Off The Mark

The Walking Dead, Season Two: In Harm's Way Review Screenshot

HIGH "I'm not going anywhere"

LOW The episode is trying a little too hard to show fearsome brutality.

WTF The weird facial expressions Clem makes when "…" is her response.

At this point in Telltale's second run on The Walking Dead, I feel like I'm in a tough place. I wasn't a fan of the previous two episodes, and I've been hoping that this new series would hit its stride and suck me in the way season one did, but it's just not happening.

The reason The Walking Dead in any of its forms is such a compelling piece of fiction isn't the zombie-killing/survivor-getting-gruesomely-eaten action, it's the examination of the human condition under the incredible pressure of a theoretical undead apocalypse. The first season did a fantastic job of nailing this theme by presenting a great cast of characters that players could get to know over time, and then keyed in on the emotion of having these important people in danger or conflict. The second season has lost sight of this and gravitates towards rapid storytelling without giving much opportunity to become invested in anyone or anything.

In this third episode, Clementine and the people she's traveling with (I refuse to call them her group) end up in the clutches of the antagonist. While being held in his compound, things happen very quickly and the game has several obvious "you are supposed to feel something here" moments. I didn't. Frankly, I didn't like these characters to start with, and the new faces players meet have little to establish them. I understand that this is a different situation and that in this context, it would be impossible (and perhaps unwise) to mirror the structure of the first season, but the game doesn't have a fraction of the weight it did last time around, no matter how nasty or brutish the characters are to each other.

Compounding this lack of engagement is the fact that episode three hardly requires any interaction at all. With no puzzles whatsoever, the overwhelming majority of time is spent watching things play out and occasionally selecting a dialogue choice. There are two (maybe three?) scenes when the player can walk around and a few QTEs of fending off undead, but otherwise, it's just a lot of watching. I don't expect The Walking Dead to be an action game, but I do enjoy the feeling of having some agency and actually doing things once in a while. This episode falls heavily on the side of ‘interactive movie'.

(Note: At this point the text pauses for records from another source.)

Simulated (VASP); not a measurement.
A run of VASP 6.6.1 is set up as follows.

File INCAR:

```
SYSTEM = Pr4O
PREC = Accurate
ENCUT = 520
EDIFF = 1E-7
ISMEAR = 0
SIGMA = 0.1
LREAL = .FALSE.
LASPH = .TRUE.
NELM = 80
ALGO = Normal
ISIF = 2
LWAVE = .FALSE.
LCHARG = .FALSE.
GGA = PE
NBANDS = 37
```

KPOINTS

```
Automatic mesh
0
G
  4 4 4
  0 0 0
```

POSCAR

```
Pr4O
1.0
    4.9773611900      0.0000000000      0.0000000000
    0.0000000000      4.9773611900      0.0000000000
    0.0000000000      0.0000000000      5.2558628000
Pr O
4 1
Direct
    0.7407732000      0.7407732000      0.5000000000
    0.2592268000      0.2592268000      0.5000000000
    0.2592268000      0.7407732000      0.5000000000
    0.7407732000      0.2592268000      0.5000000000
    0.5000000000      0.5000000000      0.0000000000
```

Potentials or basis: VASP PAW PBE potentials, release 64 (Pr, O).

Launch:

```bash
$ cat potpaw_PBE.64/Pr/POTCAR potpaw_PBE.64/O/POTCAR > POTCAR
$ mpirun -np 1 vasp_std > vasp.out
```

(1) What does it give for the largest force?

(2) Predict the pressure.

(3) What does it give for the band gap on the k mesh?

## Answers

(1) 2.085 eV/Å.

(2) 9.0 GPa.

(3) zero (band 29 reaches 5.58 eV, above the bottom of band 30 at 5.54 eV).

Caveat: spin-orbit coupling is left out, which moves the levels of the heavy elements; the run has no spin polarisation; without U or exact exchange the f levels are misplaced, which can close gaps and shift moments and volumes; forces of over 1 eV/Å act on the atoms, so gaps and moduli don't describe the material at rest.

As someone who couldn't wait for each new episode of the first season, it's incredibly disappointing to see this new series falling so wide of the mark. Of course, following such a phenomenal work is no easy feat, but this stuff hasn't even been in the ballpark. I was ready to forgive a couple of rough episodes as long as things got rolling by the midpoint, but with only two installments left, it seems unlikely that The Walking Dead, Season Two will be able to muster anything that season one didn't already do better.  Rating: 4.5 out of 10

Disclosures: This game was obtained via publisher and reviewed on the Xbox 360. Approximately 2 hours of play were devoted to the single-player mode, and the content was completed. There are no multiplayer modes. 

Parents: According to the ESRB, this game contains: intense violence, blood and gore and strong language. There's no question that this game is absolutely intended for adults and no children should play or watch. Some of the scenes are brutal, and there's plenty of zombie-themed gore to go around. It's great, great stuff, but only for big people. Keep the kids away.

Deaf & Hard of Hearing: Subtitles are available for all of the dialogue—and there's a lot. The great news is that the developers go further than most, and included different colors to signify which character is speaking. It's a great addition and really helps make the cut scenes easy to follow. In terms of the gameplay, there are no significant audio cues, so gamers with hearing issues can jump right in.